ARTICLE
15 October 2024

Leasehold And Reform Act – Who Bears The Costs?

On 4 September 2024, the Grenfell Inquiry published its Phase 2 report. The salient findings can be broadly condensed into (1) issues of systematic dishonesty, (2) deliberate and sustained strategies to manipulate...
United Kingdom Real Estate and Construction

On 4 September 2024, the Grenfell Inquiry published its Phase 2 report. The salient findings can be broadly condensed into (1) issues of systematic dishonesty, (2) deliberate and sustained strategies to manipulate testing processes, (3) conflicts of interest affecting those who were guardians of the public interest, (4) prolonged knowledge of risks but a failure to act and (5) a persistent indifference to fire safety. Importantly, the Phase 2 Report stressed there must also be drive for "much needed change".

You would be forgiven for thinking there has already been significant change (such as the introduction of EWS1's and the flurry of legislation including the Building Safety Act, the Fire Safety Act, copious numbers of Regulations and the focus on PAS:9980). You would also be forgiven for thinking why is more change therefore needed. Nevertheless I must agree there is a need for change (having acted for two core participants during Phase 2 of the Grenfell Inquiry and advised a significant number of clients in relation to fire safety and remediation).

For example the Dagenham fire on 26 August 2024, the alleged failure to comply with a Remediation Order at Orchard House in Bristol, Angela Rayner's comments that fire safety must be "accelerated" and the Phase 2 Report stating the "definition of a higher-risk building for the purposes of the Building Safety Act [must] be reviewed urgently" all demonstrate why change is needed and that it is also inevitable.

Until further legislation is tabled I would like to focus on one recent change, namely s117 Leasehold and Freehold Reform Act 2024, as I believe this is one of the most impactful changes to accelerate fire safety remediation works in recent times. s117 disapplies the prohibition of passing professional service costs to tenants via the service charge from resident management companies (RMCs) and right to manage companies (RTMs).

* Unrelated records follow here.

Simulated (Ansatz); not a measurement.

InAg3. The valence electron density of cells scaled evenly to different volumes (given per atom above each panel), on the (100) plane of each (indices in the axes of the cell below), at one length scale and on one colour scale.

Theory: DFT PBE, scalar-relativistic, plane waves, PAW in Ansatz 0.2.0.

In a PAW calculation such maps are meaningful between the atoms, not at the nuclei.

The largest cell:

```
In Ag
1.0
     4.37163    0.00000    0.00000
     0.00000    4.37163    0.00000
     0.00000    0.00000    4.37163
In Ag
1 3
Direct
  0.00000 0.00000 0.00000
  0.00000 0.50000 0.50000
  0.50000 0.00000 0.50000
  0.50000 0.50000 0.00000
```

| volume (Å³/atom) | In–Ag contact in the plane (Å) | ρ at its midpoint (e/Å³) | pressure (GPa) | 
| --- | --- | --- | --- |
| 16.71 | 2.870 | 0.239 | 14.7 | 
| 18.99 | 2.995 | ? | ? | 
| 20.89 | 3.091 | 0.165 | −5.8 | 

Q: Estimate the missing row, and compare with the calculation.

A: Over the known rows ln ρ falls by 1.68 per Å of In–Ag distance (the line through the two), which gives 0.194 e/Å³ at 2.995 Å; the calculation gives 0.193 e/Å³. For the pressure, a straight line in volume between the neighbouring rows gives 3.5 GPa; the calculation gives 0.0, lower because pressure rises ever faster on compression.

Please note this prohibition only applies to the professional costs arising from applications for Remediation Contribution Orders. The reason s117 is so impactful can be summarised as follows – RMCs and RTMs are the most likely entity to be contractually responsible for undertaking fire safety remedial works. This means RMCs and RTMs need to fund those works but they are also prohibited from seeking those costs from tenants. RMCs and RTMs must therefore seek legal and other advice as to who should fund these works (for example the various Government Funds, the freeholder, the developer or the manufacturer). These are professional service costs. Once liability has been established, the liable party or parties normally refuse to pay which means RMCs and RTMs must issue an application for a Remediation Contribution Order.

Again these are further (and very expensive) professional service costs. Until the introduction of s117, RMCs and RTMs were unable to (1) fund the initial legal advice, (2) fund the application for a Remediation Contribution Order and (3) most importantly remediate unsafe buildings. I know this because I acted for ten RMC / RTM clients who were all unable to undertake urgent remedial works simply due to funding issues. The introduction of s117 and removal of this prohibition means RMCs and RTMs can now fund Remediation Contribution Order applications. In effect, the floodgates are now open and I suspect we shall see an increase in such applications. Despite s117 (and to reiterate the need for change), more needs to be done. For example, a successful Remediation Contribution Order application may cost around £400,000 in professional fees alone. Despite this, the First Tier Tribunal (who hears such applications) has no real jurisdiction to make cost awards against the losing party or parties. Bizarrely such jurisdiction is available to the Tribunal in other types of applications though. Another example (from having been involved in a high profile Remediation Contribution Order application) is the amount of finger pointing and passing of blame. This led to around 100 parties being joined to the application which ultimately increased costs, overwhelmed all involved and delayed the progress of the application.

Change is overdue and a great deal of pressure will now be exerted to try and achieve this. Whilst certain ideas for change are positive and well intentioned (such as s117 Leasehold and Freehold Reform Act 2024), those changes do not work when other parts of the process are flawed. The real world impact and implications of any future changes must be considered in much greater detail before being implemented. A failure to do this will mean any changes will be of no tangible use to anyone.